By the end of May Thai companies have to file a corporate income tax return, use the following tax preparation checklist to gather the information you will need to prepare your tax return. 


1) Income - Worldwide income 
Thai companies are subject to tax in Thailand on their worldwide income; therefore you have to report all company income, no matter where it was born. Corporate income tax is worked on the accrual basis of accounting, so that income earned during a year is taxed in the year earned, regardless of whether the income has been received. Make sure that you include all the invoices you've sent out within the tax year as your income. 
2) Gross profit margin
Be careful about your gross profit margin because the tax man always compares your rate with the industry rate and he will not accept a tax return showing you have a gross profit less than the norm. 
3) Expenses
As the accrual basis of accounting is used for income, you also can use the same method for your expenses. Any expenses derived within the tax year can be booked as expenses whether they have been paid or not. 
There are some special deductions available, if you comply with their rules. These include:
- 200% deduction for Research and Development expenses.
- 150% deduction for job training expense.
Investment expenses - Buying fixed assets, such as computers and printers etc, cannot be deducted as onetime expenses, but you can depreciate them over the period, provided that the deduction does not exceed the cost percentage mentioned by the tax laws. 

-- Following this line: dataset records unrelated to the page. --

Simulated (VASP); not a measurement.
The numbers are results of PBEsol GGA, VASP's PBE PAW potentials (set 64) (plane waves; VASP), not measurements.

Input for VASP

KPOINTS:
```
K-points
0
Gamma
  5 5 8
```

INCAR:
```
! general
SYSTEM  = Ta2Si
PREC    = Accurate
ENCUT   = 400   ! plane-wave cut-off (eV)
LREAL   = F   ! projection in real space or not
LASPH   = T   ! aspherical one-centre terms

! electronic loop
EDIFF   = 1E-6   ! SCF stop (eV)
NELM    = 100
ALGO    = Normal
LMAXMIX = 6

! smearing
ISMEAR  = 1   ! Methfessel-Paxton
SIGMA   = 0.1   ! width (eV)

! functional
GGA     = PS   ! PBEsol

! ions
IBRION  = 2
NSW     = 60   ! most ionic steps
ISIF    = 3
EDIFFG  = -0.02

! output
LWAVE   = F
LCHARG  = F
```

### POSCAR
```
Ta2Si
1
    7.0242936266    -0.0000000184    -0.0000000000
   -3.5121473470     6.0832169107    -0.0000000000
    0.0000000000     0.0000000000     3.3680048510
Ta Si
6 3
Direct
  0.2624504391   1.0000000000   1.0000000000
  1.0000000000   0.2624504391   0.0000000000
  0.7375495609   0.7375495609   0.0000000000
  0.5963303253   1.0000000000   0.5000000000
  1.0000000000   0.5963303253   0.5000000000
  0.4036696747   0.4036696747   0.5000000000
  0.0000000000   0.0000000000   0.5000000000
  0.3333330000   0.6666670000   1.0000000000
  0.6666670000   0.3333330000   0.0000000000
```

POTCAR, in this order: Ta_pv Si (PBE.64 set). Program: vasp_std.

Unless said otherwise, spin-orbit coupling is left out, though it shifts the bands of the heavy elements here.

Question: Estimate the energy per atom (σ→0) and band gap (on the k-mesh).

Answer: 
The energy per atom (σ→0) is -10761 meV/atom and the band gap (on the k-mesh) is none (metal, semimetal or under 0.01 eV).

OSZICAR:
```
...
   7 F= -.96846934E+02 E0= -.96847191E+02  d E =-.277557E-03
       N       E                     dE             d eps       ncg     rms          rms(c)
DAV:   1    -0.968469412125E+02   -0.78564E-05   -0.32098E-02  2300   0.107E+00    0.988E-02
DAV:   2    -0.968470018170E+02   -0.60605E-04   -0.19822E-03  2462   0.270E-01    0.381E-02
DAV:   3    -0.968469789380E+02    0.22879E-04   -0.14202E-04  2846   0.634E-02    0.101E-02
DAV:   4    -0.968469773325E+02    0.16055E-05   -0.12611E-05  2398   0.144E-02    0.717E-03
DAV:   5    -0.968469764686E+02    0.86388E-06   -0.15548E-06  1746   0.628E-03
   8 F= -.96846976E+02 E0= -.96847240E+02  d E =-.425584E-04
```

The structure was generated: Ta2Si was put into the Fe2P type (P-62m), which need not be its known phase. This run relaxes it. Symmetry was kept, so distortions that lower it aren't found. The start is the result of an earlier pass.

4) Non-deductible expenses
There are some expenses that are nondeductible and should be added back as income in your tax return:
- Donations that exceed 2% of net profits.
- Entertainment expenses that exceed 0.3% of gross receipts or exceeding 10 million baht.
- Private expenses.
- Expenses that do not have an official receipt.
- Corporate income tax. 
5) Net losses carried forward from the last five accounting periods
You can use net losses from the last five years to offset against the current year's profit. 
6) Tax credit
If you have had tax withheld by your customers when paying for services, you can use that as a tax credit provided that you keep all of the withholding tax certificates. 
7) Semi-annual tax prepayment (Form CIT 51)
Check how you have estimated your annual profit and tax in your semi-annual tax return and compare this with your actual annual profit. If the profit is 25% more than you filed at the half year, you will have to pay a 20% penalty on the difference -unless you think you can explain to the taxman, in writing with your tax return, why this has happened. But please keep in mind that it is a rare that he will give up his penalty. 
8) Tax rate
The normal tax rate is 30% but there is a reduced corporate income tax rate for Thai company with paid-up capital of 5 million baht and lower. These companies are subject to a CIT rate of 0% on net profit 0-150,000 THB, 15% on net profit up to 150,001-one million baht and 25% on net profit between one million and three million baht. Profits exceeding three million Baht are subject to CIT ordinary rate of 30%.